I agree. I can't see AK dumping his shares either. However, if we believe QBL to be a $400mil MC company, then this would equate to approx. 26c per share. However with the new dilution if we still believe QBL to be a $400mil MC company this would only equate to 13c per share. If you owned say 1 mil shares before dilution and the company had MC of 400mil you would be sitting on approx $260k holding pre-dilution and only $130k holding post-dilution for the same market cap.
Additionally, if dividends are being paid, the same amount of dividend is now divided by double number of shares (essentially halving the dividend per share payment). So post-dilution you would be receiving half the payment you would receive pre-dilution.
The BIG caveat to this is, but how much would the value of QBL increase because they now own 45% more of MCL. What is the impact to the value of the overall holding? This is the big un-answered question. Because we know for a fact our individual holdings will half by 50% BUT does this mean we now think the same QBL would be worth $800mil MC when we thought before it would be worth $400 mil? This is unknown - hence we known we will be 50% worse off in dilution but no idea how much better off we will be due to the added value.
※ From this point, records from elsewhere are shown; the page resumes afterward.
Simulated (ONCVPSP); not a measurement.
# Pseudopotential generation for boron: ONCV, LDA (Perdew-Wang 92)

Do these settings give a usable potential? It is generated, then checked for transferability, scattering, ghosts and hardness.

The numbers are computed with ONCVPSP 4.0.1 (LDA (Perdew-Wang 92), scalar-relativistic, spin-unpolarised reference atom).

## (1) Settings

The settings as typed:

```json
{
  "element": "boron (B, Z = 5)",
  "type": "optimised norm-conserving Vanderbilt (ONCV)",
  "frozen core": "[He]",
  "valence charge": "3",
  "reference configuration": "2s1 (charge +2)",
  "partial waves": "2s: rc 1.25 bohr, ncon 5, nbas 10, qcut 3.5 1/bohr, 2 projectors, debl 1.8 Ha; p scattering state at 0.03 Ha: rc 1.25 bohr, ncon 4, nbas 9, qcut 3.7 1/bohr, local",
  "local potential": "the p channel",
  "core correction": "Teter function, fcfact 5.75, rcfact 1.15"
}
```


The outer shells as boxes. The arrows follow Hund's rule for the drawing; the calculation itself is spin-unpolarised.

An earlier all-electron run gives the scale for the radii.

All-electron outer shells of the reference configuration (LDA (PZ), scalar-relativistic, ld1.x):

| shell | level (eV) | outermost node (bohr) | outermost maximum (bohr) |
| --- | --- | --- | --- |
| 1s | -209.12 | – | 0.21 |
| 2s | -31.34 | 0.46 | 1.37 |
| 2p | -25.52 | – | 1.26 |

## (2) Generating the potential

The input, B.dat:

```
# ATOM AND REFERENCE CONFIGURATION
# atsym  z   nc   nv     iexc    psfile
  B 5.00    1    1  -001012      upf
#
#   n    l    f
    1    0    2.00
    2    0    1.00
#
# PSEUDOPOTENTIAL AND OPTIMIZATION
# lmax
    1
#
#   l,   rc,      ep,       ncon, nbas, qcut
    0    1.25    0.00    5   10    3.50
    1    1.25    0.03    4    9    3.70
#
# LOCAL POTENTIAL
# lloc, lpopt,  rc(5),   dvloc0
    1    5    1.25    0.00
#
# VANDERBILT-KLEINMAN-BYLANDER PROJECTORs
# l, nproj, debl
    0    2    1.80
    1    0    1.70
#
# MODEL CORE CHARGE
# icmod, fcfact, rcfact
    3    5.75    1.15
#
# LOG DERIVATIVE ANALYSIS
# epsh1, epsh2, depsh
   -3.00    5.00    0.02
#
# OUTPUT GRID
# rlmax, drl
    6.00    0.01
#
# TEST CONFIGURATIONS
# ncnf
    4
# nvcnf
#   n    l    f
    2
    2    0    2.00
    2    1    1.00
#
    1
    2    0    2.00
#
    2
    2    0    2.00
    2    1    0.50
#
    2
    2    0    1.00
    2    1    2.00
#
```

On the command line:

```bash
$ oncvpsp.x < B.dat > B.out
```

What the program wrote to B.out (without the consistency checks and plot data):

ALSO, something people are forgetting, they talk about full control of the company. Well currently QBL own 55% of MCL so they already have full control of the company (regardless if they purchase the remaining 45% or not). There is ultimately no change in control over MCL as a result of this acquisition.
ALSO, something people are forgetting, yes currently 45% of revenue would go directly to MCL (AK) and the remainder get split between QBL shareholders. HOWEVER, QBL shareholders would get 100% of any Bauxite revenue. By acquiring the remaining 45% of MCL by issuing the new shares to AK (and co.) only and diluting the rest of us, QBL shareholders NO LONGER get 100% of the bauxite revenue, but only ~50% (with the other 50% going to AK due to his holding in the new QBL).
Again, I'm a long-term holder and believe the company are on the right path. I just believe the way in which they've endeavored down this path may not necessarily be the most efficient approach.
My point is this... you cannot simply ignore the dilution effect on the company's valuation. No matter how you cut it, it WILL have an impact on SP (due to total company value calculation), the value of our current holding AND the amount of dividends received by QBL shareholders down the track.